Ron’s work connecting folks with good jobs through the Joseph Project is expanding from Milwaukee to Madison. Ron said, “That’s kind of the bottom line … helping people turn their lives around person to person.”
An unassuming church on Madison’s east side is set to become the first location outside of Milwaukee to host a faith-based employment program championed by Wisconsin’s senior U.S. senator.
The first Madison class of The Joseph Project — and the 14th since the program began in Milwaukee — will meet in October at the Capital City Sanctuary Church of God on Jenifer Street, led by Superintendent Raymond Davis.
The program, named for the Robert L. Woodson Sr. book “The Triumphs of Joseph,” is a faith-based initiative that seeks to train men and women — often with criminal backgrounds — and find them jobs with Wisconsin businesses. Most of the jobs are in the manufacturing field — an area where Republican Sen. Ron Johnson, who comes from a manufacturing background, is well-positioned to make some introductions.
Much has been written about the Joseph Project lately, particularly in the wake of violence and unrest in Milwaukee spurred by a fatal police shooting last month. The conservative National Review Online and the Wall Street Journal editorial page recently published features on the program’s successes in a city marred by stark segregation and its long-term effects on racial equity.
The people involved with the program use words like “life-changing” and “transformational” when they talk about it. Johnson adds another one: “heartwarming.”
“It’s by far the best thing I’ve participated in as a U.S. senator,” Johnson said Tuesday, after leaving a meeting with program participants in Milwaukee.
Spearheaded by Johnson, his staffer Orlando Owens and Greater Praise Church of God in Christ pastor Jerome Smith, the program has operated in Milwaukee for about a year.
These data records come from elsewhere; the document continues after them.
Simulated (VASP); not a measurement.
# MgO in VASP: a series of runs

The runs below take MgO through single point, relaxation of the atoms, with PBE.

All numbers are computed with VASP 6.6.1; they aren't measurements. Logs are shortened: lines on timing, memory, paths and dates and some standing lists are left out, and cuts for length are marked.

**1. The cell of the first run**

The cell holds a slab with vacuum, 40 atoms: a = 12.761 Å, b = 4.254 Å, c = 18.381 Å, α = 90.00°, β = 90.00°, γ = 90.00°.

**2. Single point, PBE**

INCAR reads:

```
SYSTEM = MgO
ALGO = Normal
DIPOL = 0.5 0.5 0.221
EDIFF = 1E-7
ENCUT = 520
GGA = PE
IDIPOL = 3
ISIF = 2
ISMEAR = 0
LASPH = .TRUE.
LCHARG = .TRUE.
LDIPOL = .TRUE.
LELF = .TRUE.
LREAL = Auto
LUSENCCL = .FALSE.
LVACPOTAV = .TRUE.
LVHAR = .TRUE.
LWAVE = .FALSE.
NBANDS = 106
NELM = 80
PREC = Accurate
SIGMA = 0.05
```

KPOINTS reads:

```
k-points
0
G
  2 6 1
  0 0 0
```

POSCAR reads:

Participants go through an orientation and vetting process, then attend a class in which they learn spiritual fitness, conflict resolution, stress management, interview skills, team building and financial management.
For those who make it through the class and find employment, it can be their first time in a high-paying job that offers things like health insurance or a retirement fund, Smith said. Most of the jobs start at about $10-15 an hour with the potential to earn upwards of $20 an hour, Johnson said.
Employers working with the Milwaukee class have mostly been located in Sheboygan County. Transportation is provided to participants for the first 30 days, then is offered for $10 a day.
The Madison program will work with Perry Way Foods, a Johnsonville Sausage subsidiary located in Watertown. The plant was reopened in June after being shut down for a year after a fire.
Smith said the Joseph Project hopes to partner with businesses in the Waukesha area, a location he thinks could take participants from both the Madison and Milwaukee classes.
Run entirely on donations, funding and sustainability is always a concern, both Smith and Owens said.
“That’s always a concern. Somehow or another, God always makes a way for us,” Smith said.
The program doesn’t promise “pie in the sky” results, Owens said. But its supporters are proud of the results it delivers.
About 140 people have gone through the class, Smith said. Of those participants, about 120 have had interviews with employers, and about 85 have landed jobs. Those who have found employment have had about a 78 percent retention rate, he said.
Some women have gone through the class, Smith said, but the majority of its participants have been African-American men. Unemployment among African-Americans in Wisconsin was the highest in the nation last year.
So far, somewhere between eight and 10 participants are enrolled in the Madison class, Owens said.
What makes a good candidate for the program and a successful participant is “one and the same,” he said. “A great attitude is the biggest thing.”
Beyond the program participants, Owens said, the pastor leading the class plays a significant role in offering guidance.
Johnson’s biggest asset, both Owens and Smith said, is his ability to meet with manufacturers and identify companies that have open positions.
But beyond that, Owens added, having Johnson’s name attached to the project helps lend credibility. Smith describes Johnson’s role as “kicking open the door,” while he, Owens and another Johnson staffer — Scott Bolstad — try to hold it open.
The nature of the program requires employers to be more flexible than they may have been in the past when it comes to criminal background checks. Having the backing of the Joseph Project and the senator can help encourage employers to take that step, Owens said.
The project shows, Johnson said, “that you really do help people turn their lives around one person at a time.”
While the program is still relatively small, Johnson and Owens said they’ve heard interest from senators on both sides of the aisle — Cory Gardner of Colorado and Cory Booker of New Jersey, for example — in replicating it in other states.
Smith said he “turns a blind eye” to any partisan questions or criticism of the program’s political affiliation.
“Either you’re here to help or you’re not. If you’re not, we see past it and thank God for you, but we’re going to keep moving,” Smith said.
The Joseph Project has mean the difference between being able to buy a car, pay the utilities bill and put groceries on the table or not, Smith said, calling the results “life-changing.” Owens noted that he’s seen participants go from taking the bus and walking to the church for classes to being able to afford a car for the first time.
The difference between this program and other efforts, Owens said, is its tangible results. People are tired, he said, “of having people talk and meet, talk and meet and nothing really happens. That’s really something that’s unique about this.”
Alvin Savage, a program participant who works for Nemak in Sheboygan, said in a video promoting the project that his experience gave him “more clarity.” Willie McShane, who also works at Nemak, was thankful for something straightforward: money in the bank.
“Your compassion is best demonstrated and is most successful when you demonstrate it in your local community, person to person,” Johnson said. That’s kind of the bottom line … helping people turn their lives around person to person.”